Last Saturday, around 2:00 p.m.:
Beast: Is there a washing machine at our Airbnb in Hydra?
Foodie: I don’t think so. There’s also no WiFi. I hope that not a problem.
Beast: Well that’s really going to mess up all my high power business calls but I can live with that. But no washer means we will have to think carefully about what we pack.
Foodie: You’re not going to wear one pair of underwear for four days, like last year, and then rip them off?
Beast: Of course I will. It’s one less thing to pack on the way home.
Foodie: You know what? Let’s go to that vintage store on the corner and see if we can’t finally find you a Patagonia fleece. That will be so nice to take on the trip.
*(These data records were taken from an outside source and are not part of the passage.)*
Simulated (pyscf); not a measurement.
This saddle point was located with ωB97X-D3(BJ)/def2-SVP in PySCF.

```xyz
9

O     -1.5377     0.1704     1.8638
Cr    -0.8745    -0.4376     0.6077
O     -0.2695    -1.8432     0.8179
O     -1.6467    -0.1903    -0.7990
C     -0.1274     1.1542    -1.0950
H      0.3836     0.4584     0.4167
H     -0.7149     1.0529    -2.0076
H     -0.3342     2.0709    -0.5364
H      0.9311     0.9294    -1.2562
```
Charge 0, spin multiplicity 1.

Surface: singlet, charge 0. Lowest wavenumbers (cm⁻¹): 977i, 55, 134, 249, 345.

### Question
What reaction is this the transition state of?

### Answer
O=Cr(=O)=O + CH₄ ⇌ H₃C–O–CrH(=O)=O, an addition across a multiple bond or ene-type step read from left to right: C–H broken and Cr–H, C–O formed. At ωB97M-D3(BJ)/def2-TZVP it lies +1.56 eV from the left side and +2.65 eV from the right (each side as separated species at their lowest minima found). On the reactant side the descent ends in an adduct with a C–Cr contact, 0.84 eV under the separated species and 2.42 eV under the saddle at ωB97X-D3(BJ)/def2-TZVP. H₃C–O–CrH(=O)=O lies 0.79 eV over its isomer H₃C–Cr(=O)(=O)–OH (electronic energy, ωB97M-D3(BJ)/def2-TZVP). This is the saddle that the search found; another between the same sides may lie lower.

Beast: That’s very sweet but you know what? Look at all these shirts, these sweaters–I found one that I bought last year and it still has the tags on it–I just don’t think I need it.
Foodie: WOW! You’ve been talking about getting the perfect Patagonia fleece for years now. But I am very proud of you.
Ten minutes later, walking down our street:
Beast: It’s just that I know I’d walk into the store and buy one, even though it’s not the one that I want.
Foodie: But that’s why it’s good that I’ll be there. I’ll say no, because this is a gift, if it’s not the one I suspect you’re looking for. You want a highly patterned one, right?
Beast: That’s the thing. I don’t even know what I want. Does it zip up? Is it a pull-over? I saw a really boring grey one. Maybe that’s what I want.
Foodie: You want a really absurd one, don’t you? Patterned? Garish colours?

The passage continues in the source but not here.